Budapest © Moyan Brenn
Hungary's location in the centre of Europe, along with its hospitable attitude, makes it one of the best places from which to embark on an Eastern European journey. It is both typically European and distinctly Hungarian, incorporating a mixture of historical and present-day pleasures. The country proudly upholds its traditions, culture and arts, but is attentive to what is new and fashionable in the wider world.

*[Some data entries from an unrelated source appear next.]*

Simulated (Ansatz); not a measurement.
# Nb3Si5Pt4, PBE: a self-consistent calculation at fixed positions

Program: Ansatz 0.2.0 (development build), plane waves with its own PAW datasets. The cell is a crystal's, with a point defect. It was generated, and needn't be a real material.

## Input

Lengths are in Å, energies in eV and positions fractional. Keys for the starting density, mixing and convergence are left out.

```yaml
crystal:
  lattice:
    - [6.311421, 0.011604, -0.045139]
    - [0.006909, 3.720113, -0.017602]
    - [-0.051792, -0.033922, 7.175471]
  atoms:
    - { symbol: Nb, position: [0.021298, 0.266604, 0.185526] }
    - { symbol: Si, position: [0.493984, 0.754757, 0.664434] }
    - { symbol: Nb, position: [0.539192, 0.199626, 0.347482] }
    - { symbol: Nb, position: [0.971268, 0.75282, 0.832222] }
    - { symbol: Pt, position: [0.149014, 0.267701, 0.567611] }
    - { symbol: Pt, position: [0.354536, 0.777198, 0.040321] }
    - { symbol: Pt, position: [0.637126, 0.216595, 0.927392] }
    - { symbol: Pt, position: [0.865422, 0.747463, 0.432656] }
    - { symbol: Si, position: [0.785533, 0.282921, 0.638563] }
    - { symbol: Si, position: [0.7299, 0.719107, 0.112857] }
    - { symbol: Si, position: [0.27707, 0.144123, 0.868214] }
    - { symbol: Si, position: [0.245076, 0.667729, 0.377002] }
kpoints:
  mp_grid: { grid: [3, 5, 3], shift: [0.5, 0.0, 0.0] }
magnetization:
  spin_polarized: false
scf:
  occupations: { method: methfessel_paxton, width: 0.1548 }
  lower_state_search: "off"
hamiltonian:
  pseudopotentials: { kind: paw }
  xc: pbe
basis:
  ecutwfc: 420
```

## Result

A small landlocked country sharing its borders with seven neighbouring countries, travellers to Hungary should note that it was originally inhabited by the Magyars, an equestrian nomadic tribe. They were eventually converted to Christianity and in the year 1000 their Prince Stephen was crowned the nation's first ruler. Since then Hungary has seen numerous dynastic changes, from Turkish occupation to the era of Communism, and today quaint little towns, cities and ruins in the countryside attest to this turbulent history with a rich mosaic of architectural styles and fortified hilltop castles. The Hungarian people, neither Slavic nor Germanic, are formal, reserved and intensely proud of their ancient nation and its cosmopolitan capital, Budapest.
Most visitors choose to arrive in Budapest which is situated on a lovely stretch of the Danube, a river that gives the city a good deal of its romance and beauty. It is a city of culture and of astounding beauty and grace, and visitors are generally enchanted by it. Outside of the capital the plains, rolling hills and rivers, lakes and vineyards hold much to amuse the visitor. The Baroque town of Eger, with its fine wines, attracts many, and there are a surfeit of charming and historic riverside villages along the Danube Bend, not to mention commanding fortresses, castles and palaces. The resort-lined Lake Balaton and the thermal spas and volcanically heated lake at Hévíz are just some of the country's many highlights awaiting discovery.